The rules of working together.
By using peloramarketing.com or buying a service from PELORA Marketing, you agree to these terms. We tried to make them readable.
1. Who these terms apply to
These Terms of Service ("Terms") apply to anyone who: (a) visits peloramarketing.com, (b) communicates with PELORA Marketing through any form, call, or message, or (c) purchases any service from PELORA Marketing.
If you do not agree with these Terms, do not use the Site or purchase any service.
2. What we offer
PELORA Marketing provides marketing services to healthcare, wellness, and other small-to-mid-size businesses. Current service categories include:
- Done-for-you agency retainers ranging from $2,500 per month to $18,000+ per month. Specific deliverables are defined in a separate Service Agreement at the start of the engagement.
- Consulting via consulting.peloramarketing.com, including the $897 PELORA Marketing Sprint and the $1,500 per month Coaching Retainer.
- Video production projects priced per project, typically $2,500 to $10,000+.
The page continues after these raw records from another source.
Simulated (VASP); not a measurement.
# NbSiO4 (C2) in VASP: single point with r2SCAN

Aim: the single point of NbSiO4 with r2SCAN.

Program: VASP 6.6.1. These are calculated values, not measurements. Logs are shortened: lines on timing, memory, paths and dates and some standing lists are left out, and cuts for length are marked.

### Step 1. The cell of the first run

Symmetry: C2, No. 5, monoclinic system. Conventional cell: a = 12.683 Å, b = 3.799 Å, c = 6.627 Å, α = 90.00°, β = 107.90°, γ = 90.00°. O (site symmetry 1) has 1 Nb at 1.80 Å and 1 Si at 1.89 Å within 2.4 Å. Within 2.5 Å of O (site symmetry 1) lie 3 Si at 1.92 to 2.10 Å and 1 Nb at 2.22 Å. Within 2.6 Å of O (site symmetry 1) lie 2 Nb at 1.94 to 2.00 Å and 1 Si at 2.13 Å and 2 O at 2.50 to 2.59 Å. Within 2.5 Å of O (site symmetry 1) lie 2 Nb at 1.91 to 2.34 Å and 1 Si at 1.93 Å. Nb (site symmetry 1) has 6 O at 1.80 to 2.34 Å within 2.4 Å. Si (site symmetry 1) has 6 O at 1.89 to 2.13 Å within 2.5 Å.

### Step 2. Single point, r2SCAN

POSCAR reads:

- One-off services like audits, brand kits, or landing page builds.
The exact scope of work for any engagement is defined in a written Service Agreement or invoice description before payment is collected.
3. Payment terms
3.1 Monthly retainers
Retainer fees are billed monthly in advance. Most retainers have a minimum commitment period (typically 90 days) stated in the Service Agreement. Late payments more than 7 days overdue may pause delivery until the account is brought current.
3.2 One-time projects
Project fees are typically billed 50% at the start and 50% on delivery, or paid in full upfront, depending on the engagement.
3.3 Consulting services
The $897 Sprint is billed in full at booking. The $1,500 per month Coaching Retainer is billed monthly with a 90-day minimum commitment. See consulting.peloramarketing.com for current terms.
3.4 Payment processing
All payments are processed through Stripe. We do not store full credit card numbers on our systems.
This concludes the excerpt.